The recent saga of the Bernie Sanders campaign and its own internal “fight for $15” reminds me of a passage from the Bible, specifically from the (cryptic) parable of the unjust steward: “One who is faithful in very little is also faithful in much, and one who is dishonest in a very little is also dishonest in much” (Luke 16:10, English Standard Version).
I think we can apply some of the lessons from this passage to the bigger and broader questions about whether we should trust people touting Big Plans and Grand Visions — especially when those Big Plans and Grand Visions involve them and their friends telling other people what to do.

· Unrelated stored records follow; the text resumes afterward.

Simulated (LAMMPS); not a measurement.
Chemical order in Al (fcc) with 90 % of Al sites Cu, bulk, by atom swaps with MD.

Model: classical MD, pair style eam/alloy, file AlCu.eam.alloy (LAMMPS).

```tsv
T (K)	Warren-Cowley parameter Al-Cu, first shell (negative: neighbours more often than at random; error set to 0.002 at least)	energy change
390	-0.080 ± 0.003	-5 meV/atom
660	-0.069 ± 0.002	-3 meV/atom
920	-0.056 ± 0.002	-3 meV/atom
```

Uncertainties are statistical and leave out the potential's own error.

As I wrote for Forbes, the struggle between labor and management does not exactly inspire my confidence that Sanders and others who “feel the Bern” can be trusted to manage large chunks of the economy. The Sanders campaign is staffed by people who are ideologically homogeneous. They share a common vision of what the world should look like and how the world actually works. Importantly, they share a common and well-defined goal — “get Bernie Sanders elected president” — with pretty well-defined sub-goals (“win primaries”) and sub-sub-goals (“get more people to vote in the primaries”) and sub-sub-sub-goals (“target ad buys to maximize exposure among undecided voters in the states for which our team is responsible”).
If they can’t be “faithful in very little” — if they can’t successfully and flawlessly manage labor relations in a campaign where everyone has the same ideas and the same goals — then why should we expect them to be “faithful in much”? What will they do when tasked with a larger and far more complex context, like managing the education system or health care system (whether these should be “systems” at all is another topic entirely), where the goals aren’t as clearly defined and people’s tastes, talents, and ideas are far more diverse?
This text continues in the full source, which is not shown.